Rep. Stockman: Still Waiting for NSA Metadata on Lois Lerner's Emails

By Barbara Hollingsworth | July 18, 2014 | 5:55 PM EDT

Rep. Steve Stockman (R-TX)

(CNSNews.com) – Rep. Steve Stockman (R-Tex.) says he’s still waiting for the National Security Agency (NSA) to hand over metadata of emails sent by former Internal Revenue Service (IRS) official Lois Lerner, which he says is an appropriate request by Congress to get to the bottom of the IRS scandal and protect Americans’ First Amendment rights.

On June 13, Stockman sent a letter to NSA Director Michael Rogers requesting that the agency “produce all metadata it has collected on all of Ms. Lerner’s email accounts for the period between January 2009 and April 2011.”

Stockman said he sent the letter just hours after the IRS blamed a “computer glitch” for the allegedly lost emails, which House Republicans subpoenaed in their investigation of whether the IRS inappropriately targeted certain conservative groups for political reasons.

“Your prompt cooperation in this matter will be greatly appreciated and will help establish how IRS and other personnel violated rights protected by the First Amendment,” Stockman said in the letter.

According to a brief filed July 14 by the Obama administration in Klayman v. Obama, the NSA’s information gathering ability “enables analysts to identify, among other things, previously unknown contacts of individuals suspected of being associated with terrorist organizations.” The metadata is used by the spy agency to track the activities of potential terrorists outside the U.S. in order to protect Americans.

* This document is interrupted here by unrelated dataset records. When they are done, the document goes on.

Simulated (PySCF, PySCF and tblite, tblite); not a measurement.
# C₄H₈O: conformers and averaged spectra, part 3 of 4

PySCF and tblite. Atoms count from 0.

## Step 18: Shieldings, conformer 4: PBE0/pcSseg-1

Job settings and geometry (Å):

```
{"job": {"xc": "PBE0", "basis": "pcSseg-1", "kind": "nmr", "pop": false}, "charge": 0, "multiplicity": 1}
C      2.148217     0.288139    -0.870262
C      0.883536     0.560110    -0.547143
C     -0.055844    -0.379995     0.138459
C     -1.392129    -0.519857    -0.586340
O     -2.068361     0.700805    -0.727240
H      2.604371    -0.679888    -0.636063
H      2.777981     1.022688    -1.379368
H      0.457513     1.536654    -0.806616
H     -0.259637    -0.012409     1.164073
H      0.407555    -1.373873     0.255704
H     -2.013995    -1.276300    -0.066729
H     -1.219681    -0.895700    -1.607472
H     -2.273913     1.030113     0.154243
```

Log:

But Stockman wants the NSA to use that same ability to protect Americans from possible rogue elements within their own government by determining whether Lerner was in contact with any domestic group or government agency outside the IRS while the division she headed was challenging the tax-exempt status of conservative and Tea Party groups.

“They said they collect all this, and we’re asking for it,” Stockman told CNSNews.com Thursday. “We did not hear back,” he added. “Now I don’t know if they have it or what. That’s kind of a secret what they really do have. It seems to be changing all the time.”

CNSNews.com asked Stockman if getting to the bottom of the IRS scandal was an appropriate use of NSA metadata.

“Well, yeah,” he replied. “I don’t know if you’re aware of this, but Lois Lerner’s friend at the FEC had the same mysterious loss of hard drives and data that she had. Now that’s pretty coincidental, since Lois used to work at the FEC, and her friend had to quit the Federal Elections Commission because there was apparently some impropriety there.

“And if you constantly see that all the people around her, their data’s missing, what my guess is that they’re looking at the emails and deciding that it’s better to destroy the data than reveal those emails.”

Stockman also filed a motion on July 10 to bypass the House Republican leadership and force a vote on whether to order the sergeant-at-arms to arrest Lerner for contempt of Congress.

“It bypasses the leadership if it’s voted on as a privileged motion,” Stockman told CNSNews.com, adding that his staff lawyers are currently conferring with the House parliamentarian on the proper way to proceed since the procedure dates back to 1812 and the last time it was invoked was during the 1930’s.

“My contention is that if you go before a court of law and are found in contempt, the judge usually exercises some kind of solution to that, and it’s usually a threat of incarceration. Now if we pass it, it doesn’t mean she’s going to jail. If she talks and cooperates, as she has done with the Justice Department, then she doesn’t go to jail,” Stockman told CNSNews.com.

“So more or less, it’s just saying hey, go arrest her if she doesn’t talk like in a court of law, except it’s just done in a different branch.”

It’s important that Congress insist that Lerner answer questions to protect its institutional prerogatives, Stockman said.

IRS official Lois Lerner is sworn in on May 22, 2013 before the House Oversight Committee hearing. (AP Photo)

“There is a great deal of frustration on what does contempt of Congress mean? Does it have any kind of meaning?

"I might point out the President exercises his executive prerogative with a lot more frequency. And what I’m arguing is that at some point you have to mean what you say,” Stockman added.

“And that if you say ‘you’re in contempt of Congress,’ then you need to be [held] accountable for those actions.”